On the twenty-fifth floor of an ugly tower block, the ‘architect and visionary’ Hector Blavatsky, now blind and close to dying, lives with his three children – Roland, an embittered, resentful young boy engaged in writing his ‘Theory of the Universe’ whilst rotting his brain with hours of television; Ingrid, a sensitive girl who obediently takes note of each of Blavatsky’s bizarre visions; and Audrey, the only family member who has ever ventured outside the house (and has clearly become ‘crushed’ by it too). When Audrey brings home an aloof Dr. Tim Dunn to help her dwindling father, the true damage done to these children by such isolation becomes clear. The play reaches dark conclusions about family ties and how the society in which we live affects our treatment of others.
As dark and odd a tale it may sound, it is also very funny. Moira Buffini’s playful style means that the darkest moments are handled with rib-tickling absurdity, occasionally too much. In this play, it seems Buffini’s crowd-pleasing sense of humour cannot reach its full potential due to the rather bleak subject matter in ‘Blavatsky’s Tower’. Her style is much more suited to the sell-out, West End farces like Handbagged and Dinner for which she is now known, performed to packed-out theatres and five-star reviews. So, regardless of all the loose-ends that are left dangling here, this play is undoubtedly entertaining.
Under Peter Scott’s direction, those moments of bleak farce are elevated, making for a painfully funny evening. And this is thanks in no small part to the consistently good troupe of actors on show. Emma McNab and Hannah Lloyd have a humorous rivalry as the sisters, Ingrid and Audrey, which soon swells into a near-homicidal contempt for the other. Ben Tinniswood has a suitably aloof air as Dr. Tim Dunn, delivering his funniest lines with a dazzling command of timing. A lot of the raucous laughter though is down to Tom Hurley as Roland, comically frantic and poisonous in manner. Finally, Anthony Leader adds some theatrical class to the evening as Blavatsky, portraying him as a Prospero-like figure, highlighting both the menacing and the moving aspects of an old man aware that this is not his world anymore.

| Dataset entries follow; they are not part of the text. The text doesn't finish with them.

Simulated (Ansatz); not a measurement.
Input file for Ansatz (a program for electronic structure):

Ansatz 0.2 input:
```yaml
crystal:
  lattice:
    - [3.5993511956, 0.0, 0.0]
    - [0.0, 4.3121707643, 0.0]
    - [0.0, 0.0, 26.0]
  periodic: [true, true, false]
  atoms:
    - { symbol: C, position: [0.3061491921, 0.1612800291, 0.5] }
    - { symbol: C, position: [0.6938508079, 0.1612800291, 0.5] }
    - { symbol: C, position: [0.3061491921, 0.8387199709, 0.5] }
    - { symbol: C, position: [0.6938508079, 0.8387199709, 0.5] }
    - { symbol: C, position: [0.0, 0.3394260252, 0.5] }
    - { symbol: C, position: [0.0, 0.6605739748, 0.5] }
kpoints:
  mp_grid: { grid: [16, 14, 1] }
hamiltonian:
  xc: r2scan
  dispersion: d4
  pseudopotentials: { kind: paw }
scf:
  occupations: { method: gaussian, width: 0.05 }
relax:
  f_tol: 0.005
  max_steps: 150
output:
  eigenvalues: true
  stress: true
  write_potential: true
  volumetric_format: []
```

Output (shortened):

A lot of fun is had in this production – a lot of water spilt, a lot of bellies tickled, even a yoghurt pot flew into the audience at one point. But beneath the laughter, there sits a truly dark message about human nature in an enclosed space. Take a trip up to Blavatsky’s Tower if this sounds like your sort of thing. Oh, and by the way, take the stairs.
 
‘Blavatsky’s  Tower’ is at Chapter Arts Centre, Cardiff until 11th April.